Rachel Reeves (Leeds West) (Lab): The hon. Lady says that we will not debate uprating in the future, but because the Government have reneged on the universal pension, we shall be debating uprating for pensions every year.
Jenny Willott: I shall clarify my remarks in case anyone misunderstood me. I said that we will not be debating complicated uprating changes every year. Clearly, there will still be a debate every year, I assume, on the uprating of benefits; I should hate to think they will be frozen in future. I shall talk about pensions later in my remarks.
According to the Institute for Fiscal Studies, the universal credit will mean that 2.5 million families will be better off. They will get more money, which will in time help to reduce the total benefit bill by making it more worthwhile for people to get work and remain in work and off benefits. That should generate support on both sides of the House, as it is something we all want families to do.
As well as an improvement in prospects for those on working-age benefits, as the Minister said, this morning the Government introduced changes that will make a significant difference to pensioner incomes. The level of pensioner poverty in the UK is a complete disgrace in a civilised country. During the shadow Minister's remarks, it slightly got me that he seemed to criticise the Government for not sticking to the CPI increase for pensions and going for a larger increase in pensions this year. In 2000, the previous Government were happy to see an increase of only 75p in the state pension, which most of us found stingy, measly and completely unforgiveable. At least, this Government are tackling pensioner poverty and are willing to do something serious about it.
Labour's efforts to lift older members of society out of poverty resulted in a massively complicated, overly bureaucratic system based on means-tested benefits that has left 2 million pensioners still living below the poverty line. Clearly there is something wrong with the current system, so I am delighted that real progress is being made to safeguard the value of the basic state pension. Current pensioners will now be protected by the triple lock, which is welcome. I am delighted that a Liberal Democrat manifesto commitment is being implemented by the Liberal Democrats in government. What we promised we have delivered, and the state
pension will increase by earnings, 2.5% or CPI, whichever is greatest. People over the age of retirement will have the protection they deserve. As the Minister said, the amount can be quite significant. We are talking about £15,000 over a person's lifetime, which will make a significant difference for a large number of pensioners and will, I hope, have an impact on pensioner poverty.

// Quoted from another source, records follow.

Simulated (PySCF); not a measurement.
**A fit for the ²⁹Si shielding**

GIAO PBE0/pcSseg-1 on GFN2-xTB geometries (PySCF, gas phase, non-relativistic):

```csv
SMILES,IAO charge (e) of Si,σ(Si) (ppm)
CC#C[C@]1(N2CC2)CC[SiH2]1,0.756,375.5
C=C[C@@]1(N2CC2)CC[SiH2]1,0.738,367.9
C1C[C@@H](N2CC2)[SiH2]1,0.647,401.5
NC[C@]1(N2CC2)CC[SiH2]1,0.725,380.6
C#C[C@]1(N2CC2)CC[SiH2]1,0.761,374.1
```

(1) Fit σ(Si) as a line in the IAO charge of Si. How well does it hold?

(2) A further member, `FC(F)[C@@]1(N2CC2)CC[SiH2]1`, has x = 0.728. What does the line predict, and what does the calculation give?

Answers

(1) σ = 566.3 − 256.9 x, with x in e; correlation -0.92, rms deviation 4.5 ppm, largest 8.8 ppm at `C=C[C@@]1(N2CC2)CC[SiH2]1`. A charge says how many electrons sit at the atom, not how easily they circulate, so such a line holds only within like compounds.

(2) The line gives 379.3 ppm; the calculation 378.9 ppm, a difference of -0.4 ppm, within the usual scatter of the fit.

I am glad to see that change. However, I believe that we are still building up problems for future generations of pensioners. Current pensioners' circumstances will improve significantly, but the ticking pension's time bomb was not tackled by the Labour Government or by previous Governments. I would like the current Government to take the bull by the horns and ensure that we do not end up with a problem in decades to come. Far too many people are not saving for retirement. Auto-enrolment will help in that regard, but people need to know that it will pay to save. We must reduce the amount of means-testing to ensure that people know that, if they save while they are working, it will benefit them in retirement.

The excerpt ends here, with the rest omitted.